Tullow Oil takes $440 million hit on asset write-downs

July 04, 2012 | Africa, Earnings Reports

Tullow_Oil_platform

Tullow Oil Plc’s momentum of exploration success suffered a rare hiccup Wednesday, as the U.K.-listed oil explorer said its first-half earnings would take a $440 million hit from asset write-downs, and production from a key Ghanaian oil field will be at the lower end of expectations.

The write-downs served as a reminder of the high costs of oil prospecting when finds aren’t as big as hoped, which overshadowed an otherwise optimistic trading update from the company and sent its shares lower.

Tullow, whose track record of discovering oil is among the best in the industry, attributed the write-down to the combined cost of unsuccessful drilling campaigns, oil license relinquishments and the revaluation of previous discoveries.

Chief Financial Officer Ian Springett said the decision to revalue some of its oil and gas fields now was a prudent move that would allow for greater clarity on Tullow’s near- to medium-term prospects.

“The success that we’ve had means that we are now focusing on our big projects and some elements fall down the pecking order,” said Mr. Springett.

Following a thorough review of its exploration asset values, Tullow said it had written down the value of the Odum discovery in Kenya, undeveloped discoveries in Mauritania and the Kudu prospect in Namibia, which Tullow inherited with its acquisition of Energy Africa in 2004.

Further disappointment came with news that production from the Jubilee field offshore Ghana is now only anticipated to average between 70,000 and 80,000 barrels of oil equivalent a day in 2012, lower than the previous range of 78,000 to 86,000 barrels of oil equivalent a day.

Jubilee’s output ramp-up has been delayed by ongoing repair work on some of the field’s wells.

Despite this, Tullow said it still expects to post record first-half revenues and is gearing up for a “high-impact” exploration and appraisal program of 40 wells over the next 12 months.

Output from Tullow’s producing interests averaged 77,400 barrels of oil equivalent a day during the first six months of 2012, a 3% increase on the same period last year, the company said.

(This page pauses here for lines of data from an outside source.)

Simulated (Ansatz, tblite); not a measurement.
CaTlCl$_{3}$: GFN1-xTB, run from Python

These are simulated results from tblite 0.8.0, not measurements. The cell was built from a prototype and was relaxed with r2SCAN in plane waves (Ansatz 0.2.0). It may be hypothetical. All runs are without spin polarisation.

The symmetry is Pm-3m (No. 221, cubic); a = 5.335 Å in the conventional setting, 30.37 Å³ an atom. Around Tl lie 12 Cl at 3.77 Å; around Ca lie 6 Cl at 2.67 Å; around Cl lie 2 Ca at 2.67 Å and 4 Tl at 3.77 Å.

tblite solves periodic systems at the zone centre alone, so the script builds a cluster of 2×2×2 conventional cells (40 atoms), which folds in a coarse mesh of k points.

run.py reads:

At 1029 GMT, Tullow shares traded down 27 pence, or 1.8%, at 1504 pence, underperforming the broader FTSE 100 index, which was 0.2% lower.

Analyst Anish Kapadia, of Tudor Pickering Holt, said investors could understandably be disappointed by today’s announcement. “The stock has generally high expectations…in that sense, it’s quite fair that it’s come down this morning,” he said.